Some of the credit is going to Undersecretary Edward R. McPherson, the department’s No. 3 official, who has overseen such efforts since his arrival from the Department of Agriculture in April 2004. He said in an interview last week that the department has made significant leaps in creating strong management systems. The last few department audits done by private accounting firms have been clean, he noted.

The federal student-aid office, the arm of the Education Department that operates the massive program of financial assistance for college, was removed earlier this year from a “high risk” list compiled by the U.S. Government Accountability Office, the investigative arm of Congress.
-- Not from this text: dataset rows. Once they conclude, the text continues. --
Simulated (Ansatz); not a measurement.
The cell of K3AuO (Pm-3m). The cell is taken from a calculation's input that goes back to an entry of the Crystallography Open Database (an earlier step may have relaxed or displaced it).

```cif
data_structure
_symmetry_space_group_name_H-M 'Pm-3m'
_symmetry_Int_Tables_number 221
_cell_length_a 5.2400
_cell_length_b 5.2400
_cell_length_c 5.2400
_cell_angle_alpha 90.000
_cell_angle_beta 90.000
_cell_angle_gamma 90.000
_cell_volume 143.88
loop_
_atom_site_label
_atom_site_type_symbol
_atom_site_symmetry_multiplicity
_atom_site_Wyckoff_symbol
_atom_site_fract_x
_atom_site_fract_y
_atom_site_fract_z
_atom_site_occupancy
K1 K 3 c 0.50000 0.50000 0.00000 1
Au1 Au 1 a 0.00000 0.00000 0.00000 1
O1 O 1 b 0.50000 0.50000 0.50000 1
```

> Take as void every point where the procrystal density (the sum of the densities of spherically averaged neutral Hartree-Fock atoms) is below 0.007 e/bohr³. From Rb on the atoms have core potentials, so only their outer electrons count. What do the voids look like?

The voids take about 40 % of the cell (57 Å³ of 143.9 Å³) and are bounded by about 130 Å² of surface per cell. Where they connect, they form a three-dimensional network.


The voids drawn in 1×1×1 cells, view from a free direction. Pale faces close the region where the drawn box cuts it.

“The results are real, and they’re hugely valuable,” said Mr. McPherson, who will be leaving the department Dec. 31. He has not decided whether he’ll stay in public service or return to the private sector. Before his joined the Bush administration in 2001, Mr. McPherson served as the chief executive of InterSolve Group, a Dallas management-consulting firm he founded.

Upon taking office nearly five years ago, President Bush and first-term Secretary of Education Rod Paige both stressed a need for improved management practices, in the federal government overall and specifically in the Education Department.

At the time, the department was reeling from scandals in which some employees had been charged with filing for false overtime payments and spending department funds for personal luxury goods. The student-aid office, which has $400 billion in assets and some 22 million customers, was widely considered to be in management disarray.

The situation was “really unacceptable,” said Patricia McGinnis, the president of the Council for Excellence in Government, a Washington-based organization of former federal managers. “I don’t think you can separate financial management from other elements of successful management,” she said.

Mr. Paige put then-Deputy Secretary William D. Hansen in charge of making improvements. Mr. Hansen brought in Ms. McGinnis’ organization, which served as an adviser in the process. At the end of 2001, the department released a blueprint for overhauling its management system. ("Report: Ed. Dept. Financial Steps Will Halt Abuses," Nov. 7, 2001.)

Some of the goals outlined included new internal measures to keep track of the department’s mandatory and discretionary funds, which totaled $71.5 billion in the 2005 fiscal year, and a more aggressive approach to collecting on defaulted student loans. In 2003, the department received a clean audit—only the second since it began operations in 1981.

“We think the results are very good so far,” Ms. McGinnis said. “But this is an everyday challenge. You can’t ever declare victory.”

Mr. McPherson said in the Dec. 8 interview that the Education Department’s “operating effectiveness has never been better.”

When he came to the department from a stint as the chief financial officer at the Agriculture Department, he used his own managemen techniques to build on what had already been accomplished, he said. That included working within a new organizational structure established earlier this year by Secretary of Education Margaret Spellings, Mr. Paige’s successor. ("Spellings Puts Her Stamp on Department," March 15, 2005.)

From Red to Green

Mr. McPherson, 60, said he’s tried to focus on results for students and for taxpayers and to push federal officials to take ownership of the programs they oversee by holding them accountable for results. He also said he pushed for operations to run “at a constructively aggressive pace.”

“We want to get to the essence of what is valuable and cut the time it takes to execute it,” he said. “You get better outcomes with shorter cycle times.”

Though the department has consistently improved according to President Bush’s management scorecard, which rates federal agencies on various criteria, there are some categories in which the department has scored “yellow,” meaning it has had mixed results, rather than the highest rating, green.

And there is one category in which the department has continually scored red, meaning it has failed to meet the program’s goals. Though the department received a grade of green for incremental progress in “eliminating improper payments,” it hasn’t achieved all of its goals in that area so its overall status on the scorecard remains red.

Mr. McPherson said one piece of advice he would provide to his successor, who hasn’t been named, is simple: “Focus on those things that really have the biggest value, and be bold in taking effective action. There’s more risk in not being bold enough than in being too bold.”